I'm trying to extract tag
from the From:
header of a SIP messages.
My regex: ^(From:|f:)((?!\\n\\w).)*;[ ]*tag[ ]*=[ ]*([[:alnum:]]*)
RFC 3261 allows multi-line headers. This new line should start with a whitespace. But i have a problem with multi-line headers. If the tag
is on a new line, my regex is not working.
Example correct SIP Message:
INVITE sip:13@10.10.1.13 SIP/2.0
Via: SIP/2.0/UDP 10.10.1.99:5060;branch=z9hG4bK343bf628;rport
Contact: <sip:15@10.10.1.99>
Call-ID: 326371826c80e17e6cf6c29861eb2933@10.10.1.99
CSeq: 102 INVITE
User-Agent: Asterisk PBX
Max-Forwards: 70
Date: Wed, 06 Dec 2009 14:12:45 GMT
Allow: INVITE, ACK, CANCEL, OPTIONS, BYE, REFER, SUBSCRIBE, NOTIFY
Supported: replaces
Content-Type: application/sdp
Content-Length: 258
From: "Test 15" <sip:15@10.10.1.99>
; tag = fromtag
To: <sip:13@10.10.1.13>;tag=totag
v=0
o=root 1821 1821 IN IP4 10.10.1.99
s=session
c=IN IP4 10.10.1.99
t=0 0
m=audio 11424 RTP/AVP 0 8 101
a=rtpmap:0 PCMU/8000
a=rtpmap:8 PCMA/8000
a=rtpmap:101 telephone-event/8000
a=fmtp:101 0-16
a=silenceSupp:off - - - -
a=ptime:20
a=sendrecv
How can I properly parse the multi-line headers? Thanks in advance.
I'd second the motion to use/generate a proper parser.
There's nothing stopping you from parsing the headers in a separate step, but you can still specify the grammar declaratively, which is the main point.
The best part here is indeed
- the declarative style making it easier to extend with more grammar (the surrounding bits or more details like disallowing CTL characters)
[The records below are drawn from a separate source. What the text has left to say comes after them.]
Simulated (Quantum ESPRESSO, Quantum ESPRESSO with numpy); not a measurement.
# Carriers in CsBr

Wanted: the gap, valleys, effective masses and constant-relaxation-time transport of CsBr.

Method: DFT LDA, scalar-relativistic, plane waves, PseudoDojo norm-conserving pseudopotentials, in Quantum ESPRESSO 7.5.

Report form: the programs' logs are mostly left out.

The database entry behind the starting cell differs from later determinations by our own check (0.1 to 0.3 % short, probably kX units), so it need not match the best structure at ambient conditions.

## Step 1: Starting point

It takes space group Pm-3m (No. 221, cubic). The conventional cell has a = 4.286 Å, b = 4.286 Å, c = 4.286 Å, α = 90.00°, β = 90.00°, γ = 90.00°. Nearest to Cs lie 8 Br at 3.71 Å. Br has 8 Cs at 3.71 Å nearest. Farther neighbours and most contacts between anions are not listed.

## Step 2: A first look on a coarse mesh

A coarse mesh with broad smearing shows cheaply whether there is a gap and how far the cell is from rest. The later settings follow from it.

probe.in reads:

- the "free" debugging tools (
#define BOOST_SPIRIT_DEBUG
, done)
Here's a simple take on the multiline header syntax :
rfc 2616
Header fields can be extended over multiple lines by preceding each extra line with at least one SP or HT
rfc 822
field = field-name ":" [ field-body ] CRLF
field-name = 1*<any CHAR, excluding CTLs, SPACE, and ":">
field-body = field-body-contents
[CRLF LWSP-char field-body]
field-body-contents =
<the ASCII characters making up the field-body, as
defined in the following sections, and consisting
of combinations of atom, quoted-string, and
specials tokens, or else consisting of texts>
So without further ado, here's a simple grammar for roughly that, parsing from any range of input iterators into a std::map:
using Headers = std::map<std::string, std::string>;
Here's the core of the parser:
auto& crlf = "\r\n";
auto& tspecials = " \t><@,;:\\\"/][?=}{:";
rule<It, std::string()> token, value;
token = +~char_(tspecials); // FIXME? should filter CTLs
value = *(char_ - (crlf >> &(~blank | eoi)));
Headers headers;
bool ok = phrase_parse(first, last, (token >> ':' >> value) % crlf >> omit[*lit(crlf)], blank, headers);
#ifdef DEBUG
if (ok) std::cerr << "DEBUG: Parse success\n";
else std::cerr << "DEBUG: Parse failed\n";
if (first!=last) std::cerr << "DEBUG: Remaining unparsed input: '" << std::string(first,last) << "'\n";
#endif
You can see a live demo parsing the sample headers from your question:
Live On Coliru
Printing:
Key: 'Allow', Value: 'INVITE, ACK, CANCEL, OPTIONS, BYE, REFER, SUBSCRIBE, NOTIFY'
Key: 'CSeq', Value: '102 INVITE'
Key: 'Call-ID', Value: '326371826c80e17e6cf6c29861eb2933@10.10.1.99'
Key: 'Contact', Value: '<sip:15@10.10.1.99>'
Key: 'Content-Length', Value: '258'
Key: 'Content-Type', Value: 'application/sdp'
Key: 'Date', Value: 'Wed, 06 Dec 2009 14:12:45 GMT'
Key: 'From', Value: '"Test 15" <sip:15@10.10.1.99>
; tag = fromtag'
Key: 'Max-Forwards', Value: '70'
Key: 'Supported', Value: 'replaces'
Key: 'To', Value: '<sip:13@10.10.1.13>;tag=totag'
Key: 'User-Agent', Value: 'Asterisk PBX'
Key: 'Via', Value: 'SIP/2.0/UDP 10.10.1.99:5060;branch=z9hG4bK343bf628;rport'
Note that the \r\n
combo is kept as-is in the value for the From
header. If you want to normalize that to some other LWS character, such as a simple ' '
, use e.g.
value = *(omit[ crlf >> !(~blank | eoi) ] >> attr(' ') | (char_ - crlf));
A line continuation character can be a space or a horizontal tab... depending on your regex parser you can match on \r\n[ /t] for line-continuation. That said, your regex might be quite complex testing that wherever linear-whitespace could be found... you might be better off with a custom parser breaking the header lines and testing for what you need.
Please try with the following pattern:
/(?i)(f(?:rom):(?:(?!^[^\r?\n]+)[\S\s])*((?:\s;\s*([^=]+)\s*=\s*([^\r?\n]+))))/g
Working demo at RegEx101